Instrumental Tool for Computer Morphological Analysis of some Natural Languages

Antidze J., Mishelashvili D.
Tbilisi State University, I.Vekua Institute of Applied Mathematics


 

The work has been done in order to automatize the computer morphological analysis of natural language. A specific formalism has been worked out, which simplifies the composition of a morphological analysis program.

The main feature of this formalism is as follow: the process of specific morphemes identification in a wordform is separated from the checking of that rules, which should be met by identified morphemes. The mentioned formalism implies the simplified recording both of the rules, that have to be checked and the ones that have been approved. Based on the given formalism a program product has been created, which by specific means of information transmission creates a program of morphological analysis. This program has been named a morphological analyser. By help of this program, the program for identification morphological categories of Georgian wordforms has been composed [1].

The program has not been created for a specific language and represents a generalized analyser. Although Georgian language has been used for demonstration of the program’s possibility. It can be successfully used for other natural languages, as Russian, French, German, Hungarian, Arabic, Turkish etc.
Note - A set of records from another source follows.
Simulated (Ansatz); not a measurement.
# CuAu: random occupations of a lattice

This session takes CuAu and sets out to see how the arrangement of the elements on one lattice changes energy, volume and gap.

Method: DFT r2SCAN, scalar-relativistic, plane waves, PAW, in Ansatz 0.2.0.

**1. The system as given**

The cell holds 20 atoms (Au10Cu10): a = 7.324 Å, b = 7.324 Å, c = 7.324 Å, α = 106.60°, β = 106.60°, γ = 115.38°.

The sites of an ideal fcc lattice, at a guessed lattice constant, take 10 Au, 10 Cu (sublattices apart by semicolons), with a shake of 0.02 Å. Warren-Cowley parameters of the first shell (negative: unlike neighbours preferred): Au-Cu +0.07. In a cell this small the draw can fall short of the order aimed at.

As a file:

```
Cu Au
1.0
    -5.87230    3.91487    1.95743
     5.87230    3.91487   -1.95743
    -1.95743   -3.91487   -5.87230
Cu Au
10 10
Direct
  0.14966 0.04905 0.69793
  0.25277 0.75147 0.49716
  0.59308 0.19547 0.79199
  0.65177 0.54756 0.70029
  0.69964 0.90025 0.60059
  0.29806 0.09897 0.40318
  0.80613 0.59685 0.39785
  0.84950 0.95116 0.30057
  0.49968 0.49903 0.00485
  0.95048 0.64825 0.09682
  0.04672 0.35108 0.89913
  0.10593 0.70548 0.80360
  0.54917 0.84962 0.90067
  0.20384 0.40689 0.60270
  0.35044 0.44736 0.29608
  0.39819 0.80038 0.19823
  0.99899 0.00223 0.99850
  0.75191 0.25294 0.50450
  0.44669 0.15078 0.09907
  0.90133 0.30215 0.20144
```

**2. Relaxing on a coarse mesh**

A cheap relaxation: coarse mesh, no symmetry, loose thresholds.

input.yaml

To identify existing morphemes in a wordform, the concept of possible morpheme sequence has been introduced and on the basis of the concept, morphemes have been divided into classes. Certain wordforms might not have appropriate morphemes from certain classes. This complicates the process of identification of real morphemes in a wordform, because on the basis of morphemes omonimy alternate morphemes could be formed and they should be filtered later by placing certain constraints on morphemes. Such constraints represent logical expressions in which features and their values of morphemes participate. The features and values are determined by the linguist, which should consider the existing rules for a concrete language.

During the work on the program the following basic methods have been used: algorithm of nondeterministic search of morphemes in a wordform, feature structures with specific operation on them and the form of representation of constraints. A text file describing morphology of the natural language represents information for the program. The information in it is recorded by means of a special formalism. This formalism provides analyser both with the multitude of morphemes existing in a language and record in the rules the constraints that wordform morphemes have to comply with. Constraint mechanism also enables determination of new information for a given wordform. Search mechanism, which divides a wordform into constituting morphemes, enables us with all of existing possibilities of a wordform division. Checking of constraints is conducted in parallel with the search process, that timely excludes all unwanted alternatives. Reshuffle of constraints is considered in a way that makes it possible to check the correctness of alternatives at the earliest stage. Constraints represent logical expression that is created by specific operations conducted on feature structures. In case logical expression receives a false value, search algorithm will reject the received version and will proceed searching from another version.

Formalism, which is used by the morphological analyser, is very useful. It has a number constructions, that simplifies information recording. It has an installed processor that enables the usage of parametric macro insertions. The given formalism is first of all for linguists. With the analyser it is possible to record in more compact way morphological rules for natural languages. Future use of the program of morphological analyser enables linguist to verify correctness of recorded rules, so that they could be corrected if necessary.

Morphological analyser represents a program that can become a powerful tool in the hands of a linguist after she/he gets familiar with the formalism used in it.

The program is written by programming language C++ standard and uses STL standard library. It operates in UNIX and WINDOWS operational systems although it could be compiled in any other system as well which contains modern C++ compilator.

 

 

References

 

[1]. Antidze J., Mishelashvili D.. Recognition of Georgian Wordforms and their Morphological Categories by Computer, in the volume.